There are countless ways to make a brownie and not everyone is in the fudgy brownie camp. I have to admit I judge those people just a little bit. Ok, maybe a lot. So when a certain husband revealed his preference for chewy brownies AND the corner piece, I questioned whether our marriage could survive such absurdity. I just can’t understand what could be better than dense, moist, super dark chocolatey goodness with a bit of a crackle crust on top. Swirl some peanut butter in there and game over.
Yield: 16 brownies
- 10 oz (2½ sticks) unsalted butter
- 1 cup flour
- 1 cup coco powder
- ½ tsp kosher salt
- 3 eggs
- 1½ cups sugar
- 1 cup chocolate chips (your choice of milk, dark, etc)
- ¾ cup peanut butter (optional)
- Preheat oven to 350˚F. Grease an 8x8 pan and line with parchment so that some hangs over the sides (for easy removal later).
- Melt butter. Combine flour, coco powder and salt in a bowl and whisk in melted butter.
- In a large bowl, whisk together eggs and sugar then whisk in butter/flour mixture.
- Fold in chocolate chips and pour batter into prepared pan.
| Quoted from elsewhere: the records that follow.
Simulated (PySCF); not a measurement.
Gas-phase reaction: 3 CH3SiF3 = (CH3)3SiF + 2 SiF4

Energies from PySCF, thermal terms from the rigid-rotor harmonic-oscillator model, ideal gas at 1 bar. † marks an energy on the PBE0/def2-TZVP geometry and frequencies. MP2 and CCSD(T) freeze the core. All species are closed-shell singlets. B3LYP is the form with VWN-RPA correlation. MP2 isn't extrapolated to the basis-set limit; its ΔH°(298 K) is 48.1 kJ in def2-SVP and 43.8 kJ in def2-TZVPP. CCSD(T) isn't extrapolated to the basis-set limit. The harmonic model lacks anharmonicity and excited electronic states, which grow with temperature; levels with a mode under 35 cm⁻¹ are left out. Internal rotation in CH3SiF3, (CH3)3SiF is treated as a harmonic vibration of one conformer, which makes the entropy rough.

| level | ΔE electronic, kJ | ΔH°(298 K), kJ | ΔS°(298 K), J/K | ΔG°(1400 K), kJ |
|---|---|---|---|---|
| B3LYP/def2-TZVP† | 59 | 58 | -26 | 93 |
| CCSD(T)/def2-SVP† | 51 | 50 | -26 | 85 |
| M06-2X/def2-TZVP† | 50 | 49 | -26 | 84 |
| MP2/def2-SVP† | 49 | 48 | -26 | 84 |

- If adding peanut butter: warm peanut butter slightly so that it is runny. pour evenly over batter and swirl with a knife or offset spatula.
- Bake for 25-30 minutes, until the center is set and the edges are starting to pull away from the sides.
- Let cool completely before removing from the pan and slicing.
These are the best. The only problem is choosing between pure chocolate and the peanut butter swirl. So, i went for both, alternating bites.